Fahrenheit 11/9 (2018)


Spoiler Free- provided you know who the current US President is
Documentary/ Farce/ Satire/ Horror
Rated 15
Netflix

“Trump is hilarious, don’t you think he’s hilarious?”

“Yes, but I think my dog is hilarious, and he humps everything too, I’m not going to vote him President.”
Words between a Las Vegas taxi driver and me

Let me start by saying that most Americans are great. Not that cab driver though, obviously.

I’ve been to, I think, at least sixteen States and America is a beautiful country with many wonderful people. I love it there and I’d happily live in much of it. That sounds mad to dogs and Englishmen but look, you’re farther from Donald Trump in many parts of America than you are from his consequences in the UK, and Boris Johnson.

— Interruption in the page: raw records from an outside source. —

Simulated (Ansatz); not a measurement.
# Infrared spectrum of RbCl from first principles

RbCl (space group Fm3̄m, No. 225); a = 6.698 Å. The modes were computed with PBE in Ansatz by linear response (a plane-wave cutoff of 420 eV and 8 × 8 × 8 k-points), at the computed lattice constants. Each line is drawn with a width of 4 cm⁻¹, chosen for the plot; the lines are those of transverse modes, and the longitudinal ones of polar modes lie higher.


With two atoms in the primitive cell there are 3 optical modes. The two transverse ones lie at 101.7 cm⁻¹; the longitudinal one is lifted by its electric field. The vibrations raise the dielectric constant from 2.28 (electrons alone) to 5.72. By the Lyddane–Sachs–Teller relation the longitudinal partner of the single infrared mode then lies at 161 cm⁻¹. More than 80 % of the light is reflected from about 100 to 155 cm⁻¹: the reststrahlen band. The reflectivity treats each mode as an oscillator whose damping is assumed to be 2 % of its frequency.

Michael Moore is America’s liberal Socratic electric ray; pissing people off in public to make a point. He is unsurprisingly divisive, particularly in America. Nonetheless, Moore carries growing importance. For all his righteousness, it must be remembered when watching Moore’s films that he is equal parts entertainer and investigator. Sometimes he’ll go for amusement and effect over pure high brow contemplation.

“On 11/9 2016, our new leader’s image was projected on to the Empire State building. How, the fuck, did this happen?”

How indeed.
While Fahrenheit 11/9 goes into the ins and outs of American politics in a rather revelatory way- the feeling from the first frame is that Moore is preaching to the converted. This is sad, because he has some good points, but flip the politics and it’s easy to see where he might lose viewers, especially on a platform such as Netflix where commitment to entertainment is as throwaway as internet dating and shopping and soon life. When Dignitas stop asking for money, anyway...

Moore’s good points, as ever, are his cross party interest in humanity. The dickknuckles he picks at are worthless warts who shockingly for lefties turn out to be insidious and pervasive whichever desperate way one with hope may look for help.



A lot of what Fahrenheit 11/9 rails at is the horrible human cost of greed. The Flint water horror, gun crime and countrywide exploitation of teaching staff all form peaks in this documentary on an America Michael Moore tries to view with hope. Tries, but supplies enough information (not ammunition) for you to love some of humanity, but simultaneously fear for it.

Hope is the drug of the damned.

Bedsit it? Like Fahrenheit 11/9 I imagine I’ve got a smaller audience this late on.

As my hope* dies, the passion has petered out in my writing and it shouldn't have. The biggest horror of Fahrenheit 11/9 for me is that its fire will burn only in the kindling, not the stubborn logs. Certainly Moore’s most important film to date, see it ASAP. 9/10

*if I'm really looking for hope, at least this film taught me how to spell fahrenheit.